We interviewed the founder who told us about the goals and dreams of the small London club

A club we should see in the Premier League, Portobello FC We interviewed the founder who told us about the goals and dreams of the small London club

Portobello Road is one of London's most iconic streets, a carousel through Kensington that over the years has been the stage for fashion, music, art and entertainment. Notting Hill the world-famous district hosted the set of the film of the same name and it is there in the midst of this mixture of several arts that a club was born that taking inspiration from these influences could only be unique, Portobello FC. A team that plays in the eleventh league of English football, but that for aesthetics and image should be in the upper echelons of what is currently the best league on the international scene for play, finances and more, playing against giants such as Erling Haaland, Momo Salah and Gabriel Martinelli

A process that takes time of course, and the team's founder Calum Opere-Hoyal himself, whom we interviewed to find out more about this particular club in the English capital, tells us. "We want to be successful on the pitch, but that kind of success takes time, you don't get it overnight." A modern club and one that also looks to Italy. Yes, because among the dreams and inspirations of what Portobello FC aims to be is the desire to become the 'Venezia of English football. "A club truly connected to the local community it represents through the celebration of local culture, art, fashion and music." But beyond dreams and aspirations, we asked him to tell us how one of the most fascinating clubs of recent times came to be, and one that we are sure you will soon hear and talk about, and won't be able to resist the allure of their shirts.

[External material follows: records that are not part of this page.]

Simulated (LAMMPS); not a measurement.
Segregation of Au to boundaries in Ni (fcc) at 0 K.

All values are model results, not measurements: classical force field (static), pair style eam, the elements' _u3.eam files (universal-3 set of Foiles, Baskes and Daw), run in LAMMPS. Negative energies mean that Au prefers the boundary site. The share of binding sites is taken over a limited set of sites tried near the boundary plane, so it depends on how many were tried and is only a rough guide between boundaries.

How did your club come about and why?

I’ve always loved football. One thing I dislike about football however is the lack of creativity and innovation, especially at the lower levels of the game where many clubs struggle to simply survive. Tradition is important however it should not inhibit the evolution of the game. I wanted to build a modern football club that would not be afraid to stand out, do things differently, and challenge the status quo. Living less than a minute away from Portobello Road in Notting Hill, an area in which I have spent the most of my life, I believed that Portobello Football Club could be the football club to achieve this. The area is culturally very rich. It is a centre for art, fashion, and music in London. It is internationally known. It is home to the Notting Hill Carnival, the largest street festival in Europe which celebrates Caribbean music and culture. The very popular film ‘Notting Hill’ starring Hugh Grant and Julia Roberts is obviously set here. Thousands and thousands of people from across the world come and visit each and every week. Being born and raised in the area I saw a very unique opportunity to start this football club. 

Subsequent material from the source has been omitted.